Your campus is not neutral ground, and the abortion industry figured that out a long time ago. Almost 79% of Planned Parenthood offices are within five miles of a college campus. More than half the women who walk in for an abortion are under 25.
Those two numbers are not a coincidence sitting next to each other. The freshman and sophomore years, when you are away from home and sorting out what you actually believe versus what you absorbed growing up, are the exact years somebody is betting you will keep your head down and your mouth shut.
You do not have to take that bet. There is a whole network out here set up for students like you, and the trick is just finding your corner of it before the loud parts of campus convince you that you are alone in this. We asked current and former students from a bunch of schools what worked. Seven things came up over and over.

1. See if your campus already has a pro-life club
Easiest first, because sometimes somebody already did the work and you just have to show up.
Check the club directory, walk the activities fair, ask at campus ministry. If there is already a chapter running, you skip the entire founding headache and walk into a room of people who are on your side. That is worth more in your first month than any amount of flyers.
These groups are not rare anymore either. Students for Life of America backs more than 1500 student groups across all fifty states. By their count there is a pro-life presence at something like 48% of private and Christian colleges and 57% of public ones. So before you assume your school has nothing, actually go look, because the odds are decent it does.
Source: Students for Life of America, 2025
2. No club yet? Try campus ministry
You will probably hit this one more than the first. The students who care are there, scattered around. What is missing is somebody to pull them together.
Walk into the Newman Center or the campus ministry office and just ask if anyone has thought about starting a pro-life group. A lot of the time you get back something like “yeah, we keep meaning to, nobody has run with it.”
And that is the opening. Being the one who runs with it sounds like a lot when you are eighteen or nineteen, but the people staffing those offices are usually praying somebody walks in and offers. You do not need a finished plan. You just have to be the one who says they will start.
3. Look past campus to the local churches
Maybe your school is a tough one. Small, secular, the ministry office is basically a closet, and the activities fair was nothing.
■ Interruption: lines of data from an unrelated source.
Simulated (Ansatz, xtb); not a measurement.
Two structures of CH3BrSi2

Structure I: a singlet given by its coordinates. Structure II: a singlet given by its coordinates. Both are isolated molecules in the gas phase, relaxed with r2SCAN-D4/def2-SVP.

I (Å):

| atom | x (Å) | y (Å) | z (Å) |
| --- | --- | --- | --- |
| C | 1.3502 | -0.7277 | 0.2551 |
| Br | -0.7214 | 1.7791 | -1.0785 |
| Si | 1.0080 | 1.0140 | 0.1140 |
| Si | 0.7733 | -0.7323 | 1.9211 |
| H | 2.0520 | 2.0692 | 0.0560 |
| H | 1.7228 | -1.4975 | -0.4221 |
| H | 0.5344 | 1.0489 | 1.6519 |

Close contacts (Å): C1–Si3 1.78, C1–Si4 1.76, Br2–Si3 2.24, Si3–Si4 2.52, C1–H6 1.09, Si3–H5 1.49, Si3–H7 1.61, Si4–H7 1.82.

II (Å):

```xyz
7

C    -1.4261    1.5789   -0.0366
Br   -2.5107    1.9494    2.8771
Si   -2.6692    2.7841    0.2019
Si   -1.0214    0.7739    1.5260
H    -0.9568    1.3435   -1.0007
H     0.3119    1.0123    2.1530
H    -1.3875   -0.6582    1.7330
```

Okay, so look further out. The Catholic and Christian churches around campus are the next place to check, and a fair number of them run pro-life chapters already or at least know which families in the congregation are into it. The parish a few blocks off campus sometimes has what your school does not.
The work there has a different feel than the campus version too. It is more about the surrounding community, more practical, less tabling and more actual hands-on stuff with families who need it. You will not know if it fits until you sit through a couple of Sundays and see.
4. Call your local pregnancy help center
If you only do one hands-on thing off this entire list, this is the one I would point you at.
Look up the pregnancy resource center closest to campus and ask the plain question. Do you need volunteers, do you take donations, what are you short on this month. One person we talked to was in a club that went to their local center once a month and just did whatever the staff did not have time for. Not glamorous. Kind of the whole point.
It is hard to picture how much these centers actually do until you see the year laid out. In 2024 they served over a million new clients and gave away more than $452 million in goods and services, and the people who came through reported a 98 percent satisfaction rate. Most of that ran on roughly 47,000 volunteers.
The day-to-day stuff is about as basic as it gets:
- Around 6.3 million packs of diapers in one year.
- Close to 5 million baby outfits.
- Something like 1.6 million packs of wipes.
And the reason a few college kids hauling in supplies actually matters: these centers live almost entirely on donations and hand everything out free. There is no reimbursement on the back end. Whatever shows up at the door is what they have to work with that week.
Source: Charlotte Lozier Institute, 2025 National Pregnancy Center Report
5. Find a March for Life you can actually get to
Everybody pictures the big one. The national March for Life in D.C. every January, the huge crowd walking from the National Mall down to the Supreme Court. Organizers put 2025 at up to 150,000 people, and it is the largest yearly demonstration of its kind. Do it once if you ever get the chance, it is something to see.
But getting to D.C. in January is a grind, and a bus seat plus a hotel adds up fast when you are a student.
The fix is just that the national march does not have to be your only option. State and local Marches for Life have popped up all over the place the last few years. Find one you can drive to. You end up meeting the pro-life people who actually live near you, and that crowd, the ones you will keep bumping into, ends up mattering more for staying in it than one long trip you do once and never repeat.
Source: March for Life; Washington Post 2025 turnout estimate
6. Pray
No number on this one.
Prayer is the piece that never lands in any report, and for most people who stick with this stuff it is the thing holding the rest up. Keep it simple so you actually do it. A few times a week, for expectant moms and for the babies.
Hook it onto something you already do or it slips. On the walk to your morning class, or right before you fall asleep, whatever you will remember. Nobody is going to applaud you for it. The people who have been doing this twenty, thirty years will tell you it is the engine and everything else is the car.
7. Still nothing? Then you start it
You got all the way to the bottom and your campus is still empty. Fine. Then the thing that is missing is the thing you go build.
Starting a club is less than it sounds like in your head. You are not summoning forty members out of nowhere. You find three or four who care, you fill out whatever forms the school wants, and it grows from that. The Culture of Life Studies Program has a step-by-step guide for it, and Students for Life will give you a regional coordinator who has set up new chapters more times than they can count.
Point being, the scaffolding is already there. SFLA has been helping students start groups since 2006. You are not inventing anything, you are just dragging it onto a campus that somehow still does not have one.
That is the thing to sit with for a second. Every one of those fifteen hundred groups was once a single student who could not find what they wanted and decided to be it. The school with nothing right now is one stubborn freshman short of having something. No reason that cannot be you.